How to Be a Travel Ninja With Reservations That Stay Perfect

Many things can go wrong after you make a reservation. You don’t want them to go wrong for you, and you want to be able to fix them proactively when they do. Don’t get caught off-balance.

Just yesterday American Airlines posted this advisory for travel agents about making double booking mistakes.

American loves issuing debit memos to travel agents. Point is, though, ticketing problems happen.

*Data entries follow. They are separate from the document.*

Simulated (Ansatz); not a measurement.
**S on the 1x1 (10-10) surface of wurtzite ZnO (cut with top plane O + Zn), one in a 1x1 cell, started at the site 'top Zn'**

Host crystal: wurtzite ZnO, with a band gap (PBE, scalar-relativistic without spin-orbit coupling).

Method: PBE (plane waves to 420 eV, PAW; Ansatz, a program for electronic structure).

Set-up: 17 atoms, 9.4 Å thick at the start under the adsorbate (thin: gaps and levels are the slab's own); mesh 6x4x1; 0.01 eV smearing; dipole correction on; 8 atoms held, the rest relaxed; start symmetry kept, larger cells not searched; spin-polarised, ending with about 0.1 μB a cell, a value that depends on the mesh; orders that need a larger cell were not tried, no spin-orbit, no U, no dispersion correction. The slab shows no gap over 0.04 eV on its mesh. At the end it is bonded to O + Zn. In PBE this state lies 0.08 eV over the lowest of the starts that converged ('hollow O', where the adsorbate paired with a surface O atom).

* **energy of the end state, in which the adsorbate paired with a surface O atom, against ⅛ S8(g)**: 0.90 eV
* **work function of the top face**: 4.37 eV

  • You may never really have a confirmed reservation in the first place. A third party hotel booking site may not have properly communicated with the hotel you’re staying at, or a problem especially common to United an award ticket may never have been issued in the first place.
  • Schedules change. Sometimes it’s a modest change but even 15 minutes could change when you’d want to leave for the airport.
  • Schedule changes can ruin connections. You can’t always count on being automatically rebooked to the next-best flight combination. Sometimes your reservation will have an impossible connection, other times you’ll be rebooked to something entirely undesirable.
  • Upgrade requests can disappear as a result of schedule changes, or maybe you’re in first class but get moved to a flight with no first class cabin or one that’s full. It may be the best you can do, but a modest change that works for you could keep you in the desired cabin.
  • A ticket might need to be reissued. It’s a pain to turn up at the airport to find that your ticket is not in sync with your reservation. That can take time to sort out, time you may not have at the airport.
  • A schedule change may cause the whole thing to cancel, or another problem might. United is especially bad at not passing ticket numbers through to partners properly on award tickets, the partner doesn’t see you ticketed and you no longer have an award reservation. This doesn’t happen every time of course but it happens surprisingly often, United does know about the problem but it continues. When you can get a sufficiently empowered supervisor on the phone they’re generally pretty good about opening up space on their own flights to re-accommodate but that’s less than desirable, takes time, and isn’t something you want to try to figure out at the airport.

It really amazes me how frequently problems creep up. And how helpless many travel providers seem to be at least initially when you contact them. I am more or less a professional when it comes to travel and my reservations get screwed up, not all the time but not infrequently either and I often wonder how the inexperienced traveler can possible handle getting from A to B with all of the roadblocks thrown up in front of them.

Virtually every problem is fixable if it’s discovered in advance. The key is to make sure you know the status of things before they become too difficult to fix.

  1. Always look over your confirmation, make sure the flight or hotel information matches what you expect and the travel dates do as well and also class of service or room type.
  2. Confirm, check, and double check anything that doesn’t match, with more than one agent. If everyone says you’re fine you probably are. If anyone is unsure you likely have a problem.
  3. Check on your reservations frequently, if you book really far in advance then it’s worth pulling it up at least monthly to see if anything is different. That gives you plenty of time to fix things like misconnections or flights that disappear from your reservations.
  4. Especially in the case of international award travel with airline partners, since that’s where most of the problems I encounter are, check with each operating airline that they see your reservation and they see the ticket number. Get seat assignments. Any time there is a schedule change call again to make sure they still see the reservation and ticket number and that your seats are still intact. Don’t trust the website of the airline whose miles you used.
  5. Whenever possible, check in online far in advance. Having a problem checking in doesn’t necessarily signal a problem, but it signals it’s worth checking to see whether there’s a problem (and also a flag that you may wind up having to get to the airport super early to sort through any problems that cannot be verified and corrected in advance).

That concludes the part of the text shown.